Monday, April 7, 2014

What India elections mean for the market

By Michael Kitchen

LOS ANGELES (MarketWatch) — India’s general election — a massive exercise, with more than 800 million voters, that will run until May 12 — began on Monday, and the outcome has mixed implications for investors in the country.

There is a lengthy menu of parties and candidates but really just two main contenders for the prime ministership.

In one corner is Rahul Gandhi. While no relation to India’s founder Mahatma Gandhi, his father was prime minister, his grandmother was prime minister (both were assassinated), and he is the flag bearer for the Indian National Congress party, which leads the current ruling coalition.

In the other corner is Narendra Modi, leader of Bharatiya Janata Party (BJP). The son of a tea merchant, Modi is a vegetarian and writer of poetry, and his critics describe him as a Hindu nationalist culpable for the deaths of hundred if not thousands of Muslims in communal violence when he was Gujarat chief minister.

But whatever the controversy, Modi is the clear front-runner. While Indian election polls aren’t always so accurate, Modi’s BJP is seen winning 259 seats in the Lok Sabha (the dominant house of parliament) against 123 for Congress, according to a recent survey from network NDTV cited by Agence France-Presse. With 272 seats needed to control the legislature, the BJP and its alliance look very likely to form India’s next government.

Some supporters of Modi say the markets have already priced in a BJP victory, dubbing recent gains for Indian stocks and the rupee /quotes/zigman/4868630/realtime/sampled USDINR +0.18%   as “Modi Magic.” The benchmark Sensex /quotes/zigman/1652085/realtime IN:1 -0.60%  and CNX Nifty are up 5.6% and 6.2%, respectively, for the year to date.

Such chatter has grown loud enough that current Finance Minister Palaniappan Chidambaram felt compelled to trash the theory in recent speeches.

“I am amused to read in some sections of the media that it’s the hope of a stable government that is bringing in investments and driving up the capital market and the value of the rupee,” The Wall Street Journal quoted him as saying in a speech late last month, adding that those gains are really a function of the current government.

“It’s obvious that Big Business — and I am using the word Big with a capital B — is supporting BJP, but that’s because Modi is known to favor crony capitalism,” Chidambaram said at a subsequent press briefing.

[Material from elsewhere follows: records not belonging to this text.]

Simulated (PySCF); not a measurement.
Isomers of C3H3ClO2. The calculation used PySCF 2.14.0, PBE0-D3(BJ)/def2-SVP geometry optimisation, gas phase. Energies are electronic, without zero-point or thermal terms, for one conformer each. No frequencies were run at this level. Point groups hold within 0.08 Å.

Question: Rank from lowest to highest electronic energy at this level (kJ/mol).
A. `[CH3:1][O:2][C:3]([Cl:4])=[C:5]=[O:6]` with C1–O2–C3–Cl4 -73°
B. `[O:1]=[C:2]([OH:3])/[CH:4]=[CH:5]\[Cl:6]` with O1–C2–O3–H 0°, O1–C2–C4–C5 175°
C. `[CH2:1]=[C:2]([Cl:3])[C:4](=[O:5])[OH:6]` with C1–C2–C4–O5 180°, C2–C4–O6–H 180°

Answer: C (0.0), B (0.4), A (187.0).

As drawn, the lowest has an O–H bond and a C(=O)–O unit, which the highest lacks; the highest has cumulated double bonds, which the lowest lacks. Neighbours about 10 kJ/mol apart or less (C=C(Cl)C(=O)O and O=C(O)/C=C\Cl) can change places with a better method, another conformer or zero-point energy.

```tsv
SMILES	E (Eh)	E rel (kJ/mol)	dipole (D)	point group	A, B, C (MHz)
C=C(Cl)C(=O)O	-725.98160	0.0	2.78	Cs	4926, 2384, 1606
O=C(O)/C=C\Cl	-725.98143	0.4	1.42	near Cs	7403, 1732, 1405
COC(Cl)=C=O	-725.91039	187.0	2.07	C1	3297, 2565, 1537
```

In fact, the details of Modi’s economic policy (inevitably dubbed “Modinomics” by the local news media) are still vague, with the BJP expected to release a list of proposals this week.

Reuters offers some clues as to the thrust of Modinomics, quoting some of his advisors and other supporters as comparing Modi to conservative British Prime Minister Margaret Thatcher.

“If you define Thatcherism as less government, free enterprise, then there is no difference between Modinomics and Thatcherism,” the Reuters report quotes Deepak Kanth, a London-based banker and Modi supporter, as saying. Specifically, Kanth sees Modi as smashing through India’s red tape to revive long-stalled infrastructure projects.

Indian economist Arvind Subramanian agrees that Modi’s intentions involve a Thatcher-like “Big Bang” of policy moves, but he’s not sure the BJP leader (assuming he becomes prime minister) can pull it off.

“On arrival in office, he is expected to identify the 25-50 most important stalled infrastructure projects, locate the bottlenecks and authorize their removal. Hyperactivity on resuscitating big projects will be the most visible sign of the new regime,” Subramanian wrote in a commentary published recently in several newspapers.

“But this hyperactivity will face two challenges. Economic decentralization being well advanced, the levers of economic power affecting infrastructure projects ... reside with the states. A majority, including the large states, will be controlled by opposition parties. Similarly, getting the large private-sector infrastructure companies to invest might require taking some of the debts off their books, which will raise concerns about cronyism, create moral hazard and weaken further bank balance sheets,” he writes.

Meanwhile, HSBC is tipping a pullback for the rupee, at least once the election dust settles.

“We have found the currency tends to benefit into an election but struggles to maintain such positive momentum after the event,” HSBC economists wrote in a recent note.

HSBC also warns investors to expect far more government spending than what was outlined in the interim budget earlier this year, which they saw as containing “overly optimistic assumptions on increases in tax revenues and reduction in subsidy expenditure.”

“An analysis of past elections reveals that borrowing estimates presented in the interim budget tend to be revised higher during the final budget. The largest revision in borrowing numbers occurred in the 2004-05 fiscal year, when the BJP-led National Democratic Alliance was replaced by the [Congress-led] United Progressive Alliance,” they write.